While what Joseph Garang exposed here was correct, the compromises of the SCP by that point would lead to the demise of the Sudanese Communist Party’s work. These included the compromise of accepting autonomy in the South rather than demanding full independence as well as Joseph Gorang attempting government alliances with elements of the bourgeoisie who would eventually execute him.

Sudan did at one time have a strong communist movement led by the SCP that supported South Sudan’s right to independence. The Sudanese Communist Party (SCP) had members across many nationalities in the north as well as in South Sudan. The SCP was a mass party and they were such a powerful force in the working class that the general strike they led in 1964 brought down the military dictatorship of General Ibrahim Abboud. Mass demonstrations and general strikes took place in Khartoum and spread to Port Sudan, Wad Medani, El Obeid, Kassala, and Atbara. Factories, shops, offices, and transportation services were all shut down. Curfews were ignored. In those five days the police and military were responsible for the deaths of 34 people and for 153 injuries. Brutal police and army patrols were directly challenged.

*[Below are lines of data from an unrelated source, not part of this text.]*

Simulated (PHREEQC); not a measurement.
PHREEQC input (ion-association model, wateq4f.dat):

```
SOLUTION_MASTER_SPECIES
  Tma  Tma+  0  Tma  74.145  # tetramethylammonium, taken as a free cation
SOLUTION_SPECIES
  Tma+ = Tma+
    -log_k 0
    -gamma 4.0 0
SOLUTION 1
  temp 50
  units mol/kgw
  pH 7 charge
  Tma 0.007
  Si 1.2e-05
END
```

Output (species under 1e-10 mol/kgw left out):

Two days into the general strike and five days into the mass uprising, General Ibrahim Abbud was forced to step down from his position as dictator of Sudan. Yet, it was he who left behind a bourgeois transitional government. Rather than continuing to fight to smash this capitalist state whose cops and military had just brutalized and martyred many Sudanese people, the SCP instead accepted the invitation to join that bourgeois transitional government where they were given the majority of ministerial positions. The SCP accepted those positions, but did not use them to fight for plebian power or to smash the capitalist state. Instead, they became mired in bourgeois politics and compromise. Among those compromises was dropping their previous position of support for South Sudan’s independence. Their new compromise position of supporting regional autonomy for South Sudan under the rule of the northern Sudanese state was, to a large degree, nothing more than nice words to sugar coat a position for the continued oppression of South Sudan under the rule of the northern capitalist state.

A key reason for the SCP’s betrayal of the potential of the October 1964 Revolution was the SCP’s Stalinist / Menshevik position of two stage revolution rather than the Leninist-Trotskyist theory of permanent revolution. Despite the strength of the SCP and the Sudanese working class in the 1964 general strike, the SCP sought an alliance with some non-existent progressive wing of the Sudanese bourgeoisie rather than pursuing a program of workers and peasants power and socialist revolution. These compromises were at the root of the SCP’s betrayal of the oppressed peoples of South Sudan.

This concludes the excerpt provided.